The world’s rivers hold a wealth of opportunities for exploration. Sailing down the Amazon, the Ganges or the Okavango Delta (in Botswana) can allow you to take in the stunning wildlife and intricate ecosystems that exist in these hugely varied parts of the world. Spending time in communities along these rivers can introduce explorers to the history and to rich cultural life of the communities that call these environments home.
Depending on your location, a trip to the lakes can offer an opportunity to relax with sailing and good food (Lake Como), experience the sheer majesty of nature (in Canada), or wonder about the mythic creatures that might lay beneath (at Scotland’s Loch Ness.) Whether it’s Britain’s Lake District or Russia’s Lake Baikal, a trip to the water can leave you feeling refreshed, rejuvenated, and with a renewed sense of the nature that is all around.
The steep valleys and still waters that are forged by lakes the world-over are clear examples of the power of nature. Lake Baikal, in Siberia, is on many adventurer’s bucket list, whilst the incredibly striking Lake Tahoe (on the US west coast), Lake Bled (Slovenia) and Lake Wakatipu (New Zealand) are likely to be prominent too. The world’s largest tropical wetland, the Pantanal in Brazil, is another area with top credentials for water-bound explorers.

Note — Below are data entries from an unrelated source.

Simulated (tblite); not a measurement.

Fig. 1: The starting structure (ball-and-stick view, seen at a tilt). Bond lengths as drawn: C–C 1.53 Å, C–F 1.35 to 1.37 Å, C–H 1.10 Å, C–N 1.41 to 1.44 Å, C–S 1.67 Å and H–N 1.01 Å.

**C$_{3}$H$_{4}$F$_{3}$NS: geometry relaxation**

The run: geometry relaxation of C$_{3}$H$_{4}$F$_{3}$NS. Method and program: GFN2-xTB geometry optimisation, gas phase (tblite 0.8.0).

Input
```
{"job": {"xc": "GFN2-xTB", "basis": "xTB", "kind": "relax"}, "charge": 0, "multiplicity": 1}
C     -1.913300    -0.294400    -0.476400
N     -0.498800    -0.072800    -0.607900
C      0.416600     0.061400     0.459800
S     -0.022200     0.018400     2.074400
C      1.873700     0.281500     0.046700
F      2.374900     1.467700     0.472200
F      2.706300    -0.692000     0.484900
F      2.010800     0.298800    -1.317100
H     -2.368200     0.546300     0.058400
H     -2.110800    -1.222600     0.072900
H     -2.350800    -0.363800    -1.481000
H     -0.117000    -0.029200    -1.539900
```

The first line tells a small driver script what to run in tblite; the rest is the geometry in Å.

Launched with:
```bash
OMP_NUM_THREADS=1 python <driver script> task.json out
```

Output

Numerous animal species have made these habitats their home. River fish include eels, sturgeon, tench, tilapia, catfish, salmon, trout, bass and perch, whilst other animals found in rivers, lakes and wetlands are likely to include stoats, otters, beavers, weasels, snakes, turtles, alligators and water voles. Birds include swans, kingfishers, coots, herons, cranes, ducks, egrets and flamingos.
Plants and flowers can thrive in the damp environs of a river, lake or wetland. Reeds, rushes and lots of types of grass are found along river beds and near lakes, whilst plants might include iris, wild geranium and lobelia. In wetlands, moss, buttercups and marigolds might flourish.
Most countries in the world include at least some rivers, lakes or wetlands - without them, bird, animal and plant life would find it very difficult to survive. Canada, Russia, Botswana and Peru are the countries with the most areas taken up by wetlands. The world’s most famous rivers are found in Africa (the Nile), South America (the Amazon), China (the Yangtze) and the United States (the Mississippi), whilst Canada has more lakes than the rest of the world combined.